If you’ve been following this blog for a while, you know what this picture implies.

When I started drafting this – before noon – I had not yet been advised of a magnitude 7.0 quake that occurred in the Vanuatu region. By noon, however, I had found that my forecast for the month has been fulfilled: there has been an earthquake of magnitude at least 7 somewhere on earth in the month of August.

(Considering the potential loss of life and tsunami damage, I would be happy to have been wrong… but my forecast didn’t cause it.)

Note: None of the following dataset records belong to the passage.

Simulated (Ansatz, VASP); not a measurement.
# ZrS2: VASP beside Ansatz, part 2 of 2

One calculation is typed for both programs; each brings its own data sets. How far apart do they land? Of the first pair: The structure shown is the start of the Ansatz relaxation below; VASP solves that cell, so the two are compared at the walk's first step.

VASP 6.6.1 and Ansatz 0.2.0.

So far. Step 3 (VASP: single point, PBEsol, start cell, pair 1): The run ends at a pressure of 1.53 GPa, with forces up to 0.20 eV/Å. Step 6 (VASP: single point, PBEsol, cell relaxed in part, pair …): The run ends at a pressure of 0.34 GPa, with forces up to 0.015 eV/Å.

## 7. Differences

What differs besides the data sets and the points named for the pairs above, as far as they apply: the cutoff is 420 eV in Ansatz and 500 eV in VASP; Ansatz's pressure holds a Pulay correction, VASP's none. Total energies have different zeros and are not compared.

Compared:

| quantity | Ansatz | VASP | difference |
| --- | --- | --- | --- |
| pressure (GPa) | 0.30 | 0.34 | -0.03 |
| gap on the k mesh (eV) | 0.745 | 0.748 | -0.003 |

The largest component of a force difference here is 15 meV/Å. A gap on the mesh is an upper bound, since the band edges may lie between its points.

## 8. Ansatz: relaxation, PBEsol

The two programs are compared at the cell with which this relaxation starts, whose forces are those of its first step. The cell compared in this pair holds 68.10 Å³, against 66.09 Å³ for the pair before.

Here’s their usual picture:

And here’s a close-up:

You may think it odd, but I find teaching to be very stressful – and that’s what I was doing for the past 5 days at work. It only happens every few years, fortunately.

I’m still unwinding.

I should talk more about Koenderink’s “Color for the Sciences”… I had read through p. 66 when I wrote about it last week… and then, when I picked it up afterwards, p. 67 introduced “dual numbers”. OK, I know what dual numbers are.

By way of introduction, the most common way of dealing with complex numbers is to write them as

a + i b

and do arithmetic with them assuming that we have associativity, commutativity, and that multiplication distributes over addition. We assume that a and b are real numbers, but i is just a symbol for now.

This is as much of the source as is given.